Yukio Mishima's short story "Patriotism" recounts the events leading up to a ritualistic suicide by Lieutenant Shinji Takeyama and his wife. The setting of this story, Japan in 1936, is integral to the plot. Seppuku, a form of ritual suicide, was historically a well accepted practice in Japan. Without the stigma attached to suicide within the Christian faith, the act in Japanese culture was seen as showing great honor, and represented the ultimate sacrifice one could make to show courage.
It is obvious within the text that Lieutenant Shinji has accepted that he will give his life for country and honor at some point. At the beginning of the story, the author writes, “A woman who had become the wife of a soldier should know and resolutely accept that her husband’s death might come at any moment.” Later as the lieutenant leaves the house for the day, his wife sees “the determination to die” in his face.

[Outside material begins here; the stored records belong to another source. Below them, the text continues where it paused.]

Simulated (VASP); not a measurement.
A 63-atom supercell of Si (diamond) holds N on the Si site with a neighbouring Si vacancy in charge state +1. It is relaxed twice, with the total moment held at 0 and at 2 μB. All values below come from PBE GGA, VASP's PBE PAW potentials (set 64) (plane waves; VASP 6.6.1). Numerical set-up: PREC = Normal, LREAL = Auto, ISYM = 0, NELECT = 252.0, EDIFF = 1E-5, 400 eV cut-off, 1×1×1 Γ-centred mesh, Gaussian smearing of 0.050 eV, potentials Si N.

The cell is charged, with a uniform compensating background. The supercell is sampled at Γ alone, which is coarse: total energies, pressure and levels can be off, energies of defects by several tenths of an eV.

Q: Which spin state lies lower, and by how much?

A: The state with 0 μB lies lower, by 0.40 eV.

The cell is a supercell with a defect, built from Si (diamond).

Once the mutiny begins, the Lieutenant’s loyalty becomes divided. His world and reality are turned upside down as close friends become enemies of the government that he has committed his life to protect and defend. The Lieutenant states of his close friends, “They’ll be posted as rebels, I imagine. I shall be in command of a unit with orders to attack them. . . . I can’t do it. It’s impossible to do a thing like that.” When faced with the choice to kill a close friend or turn against his government, Lieutenant Shinji decides the only way he can save his honor is to die at the hand of his own sword.